However, many Christmas films feel more like an advertisement for the holiday season, with paper thin stories that would probably not be tolerated—let alone cherished—if it weren’t for the underlying Yuletide theme. These films are easy to watch specifically because they’re so simplistic, and since the themes surrounding Christmas (love, forgiveness, kindness, community) are self-evident, no work is done to weave them into the narrative. Such ideas are simply implied by the season and we are expected to do all the legwork.
At this point, perhaps it’s worth mentioning that I’m not going to write a grouchy review of why your favourite Christmas movie is actually terrible; there are lots of films I haven’t mentioned which I think are absolutely fine. Neither will I list the Christmas movies I find to be shallow and cheap—we haven’t got all day, after all. The Hallmark Channel released over 20 Christmas films last year, which means it probably takes them less time to write those things than it took for me to write this essay.
Instead of dissecting the entire genre, I’ll focus on one film in particular: Love Actually (2003). What movie captures the quintessential Christmas spirit more potently than Richard Curtis’ holiday-themed romance? I don’t necessarily dislike the film and I understand its appeal. In fact, my main criticism lies in the fact that it’s designed to be liked. With its charismatic cast, fan-favourite soundtrack, Love Actually is manufactured to give you that warm and fuzzy Christmas feeling. However, this sensation was created in a lab.

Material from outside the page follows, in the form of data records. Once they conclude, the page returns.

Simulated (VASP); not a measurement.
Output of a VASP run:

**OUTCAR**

My argument is a teleological one: the film is rather obviously just another object of Christmas consumption, designed to be easily digested by the largest number of people possible, thus becoming another product in a season increasingly dominated by capitalist pursuits. With nine plot lines, a sensation of excess permeates this film. There’s so much love, so much romance, so much Christmas! Without sounding like the Grinch or Ebenezer Scrooge, this unrestrained surfeit can be seen as a metaphor for seasonal splurging. Noel Carroll wrote that consumerism “is a perpetual motion machine—always churning, always expanding.” In large part, that describes Love Actually.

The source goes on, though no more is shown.